Simultaneous Trigonometric Equations - solving for angles

[m101]

Summary:: I have a series of three equations that transform three angles of a system (J1, J2, J3), into three spatial x, y, z coordinates. I want to invert them to find the angles from the coordinates.

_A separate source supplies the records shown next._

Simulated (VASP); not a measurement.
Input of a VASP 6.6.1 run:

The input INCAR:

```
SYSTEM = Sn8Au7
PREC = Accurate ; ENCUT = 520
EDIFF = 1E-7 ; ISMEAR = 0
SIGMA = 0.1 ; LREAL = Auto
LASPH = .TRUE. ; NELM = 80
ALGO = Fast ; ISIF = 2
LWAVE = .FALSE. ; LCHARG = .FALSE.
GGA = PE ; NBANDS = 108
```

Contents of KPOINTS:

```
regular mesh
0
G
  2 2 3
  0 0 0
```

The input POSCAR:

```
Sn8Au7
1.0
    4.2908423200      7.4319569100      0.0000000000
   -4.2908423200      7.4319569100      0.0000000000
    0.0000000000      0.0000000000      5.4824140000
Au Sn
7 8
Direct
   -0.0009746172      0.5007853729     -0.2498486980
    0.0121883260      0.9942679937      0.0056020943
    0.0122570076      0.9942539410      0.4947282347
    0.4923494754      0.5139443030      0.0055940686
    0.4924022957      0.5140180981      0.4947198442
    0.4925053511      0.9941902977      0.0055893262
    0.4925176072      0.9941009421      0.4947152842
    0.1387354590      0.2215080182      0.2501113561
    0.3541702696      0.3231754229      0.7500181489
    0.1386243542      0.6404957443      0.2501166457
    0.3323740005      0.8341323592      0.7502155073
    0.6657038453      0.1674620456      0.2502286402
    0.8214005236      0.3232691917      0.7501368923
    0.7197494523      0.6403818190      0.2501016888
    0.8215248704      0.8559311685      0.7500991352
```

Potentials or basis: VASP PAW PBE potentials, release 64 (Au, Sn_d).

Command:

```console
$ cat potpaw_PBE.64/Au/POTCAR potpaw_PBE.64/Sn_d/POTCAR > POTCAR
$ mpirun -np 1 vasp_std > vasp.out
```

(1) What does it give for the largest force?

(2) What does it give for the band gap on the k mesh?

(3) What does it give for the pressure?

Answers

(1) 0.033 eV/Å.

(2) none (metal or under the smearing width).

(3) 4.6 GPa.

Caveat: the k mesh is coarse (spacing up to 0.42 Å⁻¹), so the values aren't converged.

Reference: https://www.physicsforums.com/forums/general-math.73/post-thread

I have a series of three equations that transform three angles of a system (J1, J2, J3), into three spatial x, y, z coordinates as follows:

x = A + B cos(J3) + C sin(J2) cos (J1)

y = A + B cos(J3) + C sin (J2) sin (J1)

z = C (cos(J2) - 1) - B sin (J3)

Here A, B and C are numerical constants that I know the value of. What I want is to be able to invert the problem, namely find expressions to calculate the values of J1 to J3 given a set of coordinates (with the angles within the range -180 to 180, where a solution exists). I am struggling a bit with this. Is this possible and if so how can I go about it. Thank you in advance for any help or hints.

 

[fresh_42]

What did you try so far? Do you have the trig function values as a quotient of lengths?

 

[m101]

So far I have tried to rearrange the equations and use trig identities to simplify them.

 

[fresh_42]

And ...? Let us see what you have done. You could e.g. subtract the first two equations and get
$$
\dfrac{x-y}{c}=\sin(J2)\cdot (\cos(J1)-\sin(J1))
$$

At first sight, I would assume that it is not uniquely solvable. My attempt would be to use the exponential complex function to replace the trig functions, but that's just an idea and I don't know whether you know the formulas.

 

[vela]

In vector form, you have
$$\begin{pmatrix} x \\ y \\ z \end{pmatrix} =
\begin{pmatrix} A \\ A \\ -C \end{pmatrix} +
B\begin{pmatrix} \cos j_3 \\ \cos j_3 \\ -\sin j_3 \end{pmatrix} +
C\begin{pmatrix} \sin j_2 \cos j_1 \\ \sin j_2 \sin j_1 \\ \cos j_2 \end{pmatrix}$$ From the last term, $j_1$ and $j_2$ seem to be the azimuthal and polar angles in spherical coordinates. Looking at the problem in terms of vectors might help you find a solution.